Sunday, June 19, 2011

The Real Downward Spiral

GOP presidential hopeful T.PAWlenty (what he reportedly prefers to be known as) railed at the RightOnline convention in Minneapolis yesterday that it's imperative to elect more regressives (my word, not his) to high office and "end the downward spiral this country's in."

But, wait! I shot back (granted it was only at my NPR-tuned radio). Wasn't it the regressive policies of the previous president and fellow corporate/megawealthy-friendly elected officials that plunged this country off the cliff in the first place?

This is but one factor that is viewed through what seems like opposite sides of the looking glass and result in such diametrically different ideas about conditions and policies that form our society and increasingly polarizes the country.

Take the impact labor unions have had on the national economy, for example.

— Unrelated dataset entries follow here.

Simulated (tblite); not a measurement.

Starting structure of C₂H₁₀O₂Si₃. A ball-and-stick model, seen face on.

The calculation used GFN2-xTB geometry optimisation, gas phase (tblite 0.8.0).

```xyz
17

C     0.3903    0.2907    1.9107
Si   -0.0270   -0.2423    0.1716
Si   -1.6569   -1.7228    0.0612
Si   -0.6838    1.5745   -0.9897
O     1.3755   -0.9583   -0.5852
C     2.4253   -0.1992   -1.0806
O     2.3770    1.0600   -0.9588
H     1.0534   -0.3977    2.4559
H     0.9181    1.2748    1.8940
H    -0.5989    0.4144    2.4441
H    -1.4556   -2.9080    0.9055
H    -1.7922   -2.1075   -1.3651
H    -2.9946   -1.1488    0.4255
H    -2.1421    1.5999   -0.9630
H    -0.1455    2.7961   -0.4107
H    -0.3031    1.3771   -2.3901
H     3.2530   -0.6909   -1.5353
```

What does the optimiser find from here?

One view is that unions, not corporations, have been the tide that has lifted all boats in this country. Working and workplace conditions, which unions have fought to improve, including job-safety regulations, child-labor restrictions and work-day and work-week limitations eventually became the law of the land, thus benefitting the nation's entire workforce, non-unionized as well as unionized. All workers in the U.S. benefitted from the higher wages, pension contributions and healthcare benefits unions won for their workers.

Then along came globalization and corporate operations and jobs, particularly manufacturing operations and jobs that had formed the backbone of what is viewed as America's middle class, evaporated from American cities and emerged in other countries, countries where the manufacturers didn't have to be bothered with such nettlesome and expensive gnats as healthcare and retirement benefits and livable, by U.S. standards, wages.

This view sees unions as villains. By demanding ever-higher wages and ever-more costly benefits for their workers, unions priced America out of the employment market and drove employers overseas to labor markets where workers are happy to work for a fraction of what companies have to pay Americans and who don't demand or even expect retirement and healthcare benefits.

In the other view, corporations are the villians. It is corporate greed that sends corporations to labor markets when they can pay wages at a fraction of what they would have to pay U.S. workers. That enables corporations to pile up ever-greater company profits, enrich their investors with ever-larger dividends and, in the appallingly incestuous corporate board-of-directors system, reward their top executives more and more obscenely bloated compensation packages and bonuses.

Which view is correct? Perception will probably always depend on which side of the looking glass the viewer is looking at. But here is a reality that, so far as I'm concerned, blows a hole in T.PAWlenty's rant.

For corporations to pay pennies-on-the-dollar wages for goods -- and now even services -- they produce, they are not only driving down their own costs and, thus, increase their profits, which are at record highs -- they are driving down the standard of living in the United States.

The downward spiral this country is in is a correction to the global workforce employers have accessed. As more Americans have less access to what used to be good-paying manufacturing jobs, they have less income to spend on the goods and services employers are providing via foreign workers.

Spending less on goods and services in this country results in less revenue for public services. Just think about the myriad ways people are finding to cut corners: Don't eat out as much, put off major and even minor purchases, take 'staycations' because they can't afford the travel, accommodation and entertainment expenses traditional vacations involve. Not only are the travel, restaurant, hotel and amusement park industries making less, so too are taxes associated with such expenditures drying up.

So now in addition to Americans being paid less and finding fewer jobs in the private sector, they're being laid off in the public-service sector, which results in their having less income to spend on goods and services.

As a result, instead of "keeping up with the Jones", Americans are being forced into "moving down with the Chans."

That, T.PAWlenty, is a downward spiral.